Canada Border Services - Arbitrary Censors Gone Wild
Canada Border Services is up to its old nasty tricks again, seizing gay films destined for Ottawa's gay & lesbian Inside Out film festival. All three films have been shown in Canada before, and two of them are rated PG. But CBSA is insisting that it pre-screen all three films, a process they indicate may take up to 4 days - the films were slated to be viewed this weekend.
This sort of arbitrary censorship has been going on at CBSA for decades. Years ago, when I was on the board of the Making Scenes film festival (Ottawa's previous queer film festival), we held a screening of the documentary "Little Sisters, Big Brother", which tracked the decade-long efforts of the Little Sisters bookstore in Vancouver to fight against Canada Customs (now CBSA) seizure of its books. The courts sided with the bookstore. Back in the 1970s and early 80s, Canada Customs used to black out information pertaining to safe sex information because it was deemed pornographic - a thoroughly appalling practice in the early days of the AIDS crisis. Gay and lesbian bookstores and festivals face this issue all the time, and have ongoing troubles covering legal costs associated with gaining the release of their materials.

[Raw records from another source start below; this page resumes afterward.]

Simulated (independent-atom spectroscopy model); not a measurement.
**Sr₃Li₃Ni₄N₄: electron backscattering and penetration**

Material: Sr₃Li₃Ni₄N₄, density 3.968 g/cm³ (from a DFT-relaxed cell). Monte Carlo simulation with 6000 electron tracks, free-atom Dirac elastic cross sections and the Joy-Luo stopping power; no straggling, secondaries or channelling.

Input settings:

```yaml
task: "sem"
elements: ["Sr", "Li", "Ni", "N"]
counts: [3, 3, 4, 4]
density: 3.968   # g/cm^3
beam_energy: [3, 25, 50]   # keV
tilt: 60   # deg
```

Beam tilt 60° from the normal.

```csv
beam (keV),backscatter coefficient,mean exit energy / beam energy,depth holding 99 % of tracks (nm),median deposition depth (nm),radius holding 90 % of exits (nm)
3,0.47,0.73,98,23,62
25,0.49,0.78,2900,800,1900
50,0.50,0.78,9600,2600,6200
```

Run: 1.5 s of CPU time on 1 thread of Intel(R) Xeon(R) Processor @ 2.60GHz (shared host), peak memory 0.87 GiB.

It's ridiculous that bookstores and film festivals are still having to go to court to have these materials released - and doubly so when the materials have already been shown in this country! Small, volunteer-run festivals don't have the resources for legal challenges; they can barely afford to pay for a part-time staff member. When their financial lifeblood - the films they screen - is seized, they risk financial ruin.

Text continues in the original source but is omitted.